The Canadian Arctic gave rise to the legends surrounding many famous men, and helped colour the legend of a famous woman: Lady Jane Franklin, the wife of explorer Sir John Franklin. His ill-fated 1845 expedition in search of the Northwest Passage is one of the most written-about sagas in our country’s history, and the discovery in 2014 of one of the two ships involved in the expedition—HMS Erebus—may hold evidence that will shed light on the fate of Franklin and his men.
Lady Jane (1791–1875) is a woman who is invariably described as “indomitable”, so much so that the adjective might be mistaken for one of her given names. Born at a time when women had few options apart from marriage, she used her intelligence, skill, and astuteness to advance the career of her husband, John Franklin, whom she married in 1828. He had already made three Arctic expeditions by that time, with the first (1819–22) earning him the nickname “the man who ate his boots”, after several members of his expedition died of starvation and others, including Franklin, attempted to eat their leather boots for sustenance. In a foreshadowing of the 1845 expedition, there were also charges of cannibalism laid against members of the party, although not against Franklin himself.
Franklin was knighted in 1829, and in 1836 was appointed the Lieutenant-Governor of Van Diemen’s Land (now Tasmania). He served there until 1843, with his wife throwing herself behind various projects, working to set up a university and museum. A keen traveller, she explored much of the island, “roughing it” in a way that most men of her age—let alone women—would never have attempted.
Franklin was removed from his position in 1843, for reasons that remain unclear to this day. Back in England, there were rumours that the British Admiralty was going to mount another major push to find the famed Northwest Passage through the Arctic, and Lady Jane lobbied hard for her husband—by that time nearly 60, and with his exploring days well behind him—to lead the expedition. The man who commanded the ships that found the Northwest Passage would live on forever in history, something that was doubtless in Lady Jane’s mind after her husband’s dismissal as Lieutenant-Governor.

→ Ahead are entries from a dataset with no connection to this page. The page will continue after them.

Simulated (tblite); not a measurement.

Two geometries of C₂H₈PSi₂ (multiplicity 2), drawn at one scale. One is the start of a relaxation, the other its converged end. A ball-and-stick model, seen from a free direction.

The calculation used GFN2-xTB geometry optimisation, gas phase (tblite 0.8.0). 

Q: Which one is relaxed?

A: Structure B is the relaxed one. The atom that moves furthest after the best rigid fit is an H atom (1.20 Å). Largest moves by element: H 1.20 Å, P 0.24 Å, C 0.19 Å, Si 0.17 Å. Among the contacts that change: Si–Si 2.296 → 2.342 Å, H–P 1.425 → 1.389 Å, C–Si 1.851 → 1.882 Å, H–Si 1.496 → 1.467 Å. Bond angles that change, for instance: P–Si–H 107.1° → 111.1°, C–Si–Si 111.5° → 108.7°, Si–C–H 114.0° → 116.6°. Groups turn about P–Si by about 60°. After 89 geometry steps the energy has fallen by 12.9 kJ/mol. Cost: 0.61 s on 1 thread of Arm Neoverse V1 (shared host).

Erebus and her sister ship, HMS Terror, set sail on May 19, 1845. The ships, and their complement of 129 men, were last seen by Europeans on July 26, 1845. After that they sailed into the sea of legend, disappearing into the vast Arctic waste.
In England, Lady Jane waited for news of her husband. In 1847, with no news having been received from the ships, she petitioned the British government to send a search party, but one was not dispatched until 1848. In 1850 she sponsored the first of seven search expeditions she would personally fund between then and her death in 1875, and was responsible—through her connections in British society and the government—for the sending of several others. She worked tirelessly to keep her husband’s name at the forefront of the public’s mind, even after it became clear that there was little or no hope of finding him or other members of his party alive.
In 1854 Scottish explorer Dr. John Rae—remember that name—was surveying the Boothia Peninsula in what is now Nunavut, and his talks with Inuit hunters revealed the fate of the Franklin expedition: the ships had been frozen in ice over two winters, and the entire party had perished, with some of the men resorting to cannibalism. Even though the evidence seemed conclusive, Lady Jane held out hope that written records of the expedition might be found, which would prove her husband had discovered the Northwest Passage.
By early 1858 it would have been entirely reasonable for Lady Jane—then 66 years old—to retire to a life of quiet, but she was an inveterate traveller who longed to see more of the world than the confines of an English country garden. She set out with her niece, Sophy Cracroft, on a series of voyages that would have taxed the hardiest of men, travelling around the world at a time when passage across oceans was achieved in sailing ships, and travel on land was often even more arduous. Thus it was that in February 1861, aged 69, she found herself in the young colony of British Columbia.
She and Sophy disembarked in Victoria, making their way to the town in a wooden wagon drawn by two horses. For seven weeks they lived in a lodging-house kept by a barber and his wife, which Cracroft described in her diary as “the very best in the place—really very tolerable”. In March they travelled across Georgia Strait to the mainland, then up the Fraser River, past Indian villages and groups of men panning for gold, marvelling at the scenery: “a succession of mountains on which rose snowy cones and lofty shoulders connecting the snow line.”
Lady Jane climbed into a canoe for part of the voyage, travelling to the waterfall above Yale that marked the first portage on the Fraser. During the trip she beheld “a long pole stretching over the stream, on which was hung a white banner with the words ‘Lady Franklin Pass’ printed in large letters. The Indians stopped their paddling and we were told that this name was bestowed by the inhabitants of Yale in honour of [Lady Jane’s] visit.”
“Lady Franklin Pass” did not last as a place name, but the indomitable Lady Jane is commemorated to this day by Lady Franklin Rock, which splits the Fraser River just above Yale; a local connection to an Arctic legend.